The 'cloud' refers to the use of the internet--rather than your local machine--to perform normal computer functions. Moving operations from your computer to the cloud can free up space and boost functioning. Many sorts of files can be moved online; for example, there is no reason to keep a large number of photos on your hard drive. Put these photos on a photo-storage website instead. The cloud is actually more convenient than your computer, since the cloud allows you to access your files and data from any computer with an internet connection.
4. Add RAM.
Any application you run on your computer uses up RAM (random access memory), and insufficient RAM means your computer and programs will operate slowly. A simple solution is to buy more memory for your old computer since installing extra RAM is relatively easy. Of course, RAM will cost you some money, but not nearly as much as buying a whole new computer. For the boost in performance it can provide, RAM is cheap.
5. Multitask less.
Aged computers can't handle running multiple programs at once very well. Having a bunch of applications open at once may be convenient; however, it will degrade performance and make it more likely that your computer freezes. Aim to have only one or two applications open at a time. Some circumstances may demand that you have more programs operating, but otherwise, give your old computer as little to do as possible.

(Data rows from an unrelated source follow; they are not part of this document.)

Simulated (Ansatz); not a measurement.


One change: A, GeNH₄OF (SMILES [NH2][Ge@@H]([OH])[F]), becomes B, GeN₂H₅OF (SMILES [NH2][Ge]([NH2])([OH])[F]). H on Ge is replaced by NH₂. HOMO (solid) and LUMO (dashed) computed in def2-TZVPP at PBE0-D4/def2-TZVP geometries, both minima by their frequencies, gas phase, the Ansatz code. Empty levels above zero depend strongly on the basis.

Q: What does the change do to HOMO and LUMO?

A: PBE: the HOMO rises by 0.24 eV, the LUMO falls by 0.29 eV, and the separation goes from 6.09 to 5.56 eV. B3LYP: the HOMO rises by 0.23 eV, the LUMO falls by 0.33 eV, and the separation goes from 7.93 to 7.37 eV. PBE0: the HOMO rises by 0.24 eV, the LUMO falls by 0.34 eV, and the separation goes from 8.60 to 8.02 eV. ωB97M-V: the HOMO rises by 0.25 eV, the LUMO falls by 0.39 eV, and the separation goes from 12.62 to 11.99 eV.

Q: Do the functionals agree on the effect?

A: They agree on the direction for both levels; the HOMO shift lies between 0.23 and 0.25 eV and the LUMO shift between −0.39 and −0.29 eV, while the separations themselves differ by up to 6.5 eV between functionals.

Software and operating systems both receive upgrades on a regular basis. If you're still running the same applications and operating system that was shipped with your computer, chances are newer versions have been made available. These versions of software will run better and function more efficiently, so check online to see if an application has received any upgrades. A new operating system will offer an even bigger boost to performance, though this option will cost more.
Just because your computer is old doesn't mean it's worthless. Most old computers have more life left in them than their owners would suspect. Simply follow Panawe Batanado’s expert advice above and see your computer's performance rebound. Getting everything you can out of your old machine is preferable to spending a huge sum on a brand new computer.